Friday, August 26, 2016

Criticize me and you criticize everyone like me




     Being black and being stupid are two entirely separate, independent conditions. Blackness does not make you stupid any more than stupidity makes you black. If it did, a lot of Donald Trump supporters would wake up aghast to find themselves suddenly African-American (though not as horrified as African-Americans would be to suddenly have all these Trump supporters in their midst).
     The two conditions can, of course, reside in the same individual, such as former Sen. Carol Moseley-Braun who was both black and dumber than a rock. She manifested this in a variety of alarming ways, including, as I pointed out during her quixotic bid for mayor in 2011, by ballyhooing a deeply flawed poll that suggested she would defeat Rahm Emanuel which, let the record show, she did not.

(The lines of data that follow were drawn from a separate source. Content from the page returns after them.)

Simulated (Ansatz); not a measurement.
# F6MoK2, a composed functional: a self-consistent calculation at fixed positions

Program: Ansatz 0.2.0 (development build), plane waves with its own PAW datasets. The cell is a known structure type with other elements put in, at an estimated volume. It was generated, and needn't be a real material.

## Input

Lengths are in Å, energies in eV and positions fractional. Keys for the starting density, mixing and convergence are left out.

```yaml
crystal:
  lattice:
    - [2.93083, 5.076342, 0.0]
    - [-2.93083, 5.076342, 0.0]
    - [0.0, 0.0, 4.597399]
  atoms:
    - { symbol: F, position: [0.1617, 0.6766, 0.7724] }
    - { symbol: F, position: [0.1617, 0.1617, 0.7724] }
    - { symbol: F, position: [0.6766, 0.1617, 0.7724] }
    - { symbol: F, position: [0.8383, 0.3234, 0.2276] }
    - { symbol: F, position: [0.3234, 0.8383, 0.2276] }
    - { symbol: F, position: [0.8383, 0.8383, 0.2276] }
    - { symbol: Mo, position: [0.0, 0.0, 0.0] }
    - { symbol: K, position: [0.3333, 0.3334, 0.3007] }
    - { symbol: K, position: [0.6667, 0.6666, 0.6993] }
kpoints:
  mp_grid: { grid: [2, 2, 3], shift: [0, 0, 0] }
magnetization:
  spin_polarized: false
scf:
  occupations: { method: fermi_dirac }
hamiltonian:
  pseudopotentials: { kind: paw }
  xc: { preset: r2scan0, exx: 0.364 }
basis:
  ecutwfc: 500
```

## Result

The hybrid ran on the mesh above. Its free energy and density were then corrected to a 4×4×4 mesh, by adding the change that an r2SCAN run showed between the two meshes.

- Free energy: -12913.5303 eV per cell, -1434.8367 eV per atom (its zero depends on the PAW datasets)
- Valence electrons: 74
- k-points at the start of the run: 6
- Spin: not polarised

     When I wrote a column elaborating upon that theme, Moseley-Braun howled that I was a racist — you can go on YouTube and see videos of her minions picketing the paper, demanding I be fired — arguing that to criticize her was to criticize all African-Americans.
     This came to mind when the senator currently holding her seat, Mark Kirk, said Barack Obama was “acting like a drug dealer in chief” and Kirk’s opponent, Tammy Duckworth, called the remark “unhinged,” which Kirk denounced as an attack on all stroke survivors everywhere.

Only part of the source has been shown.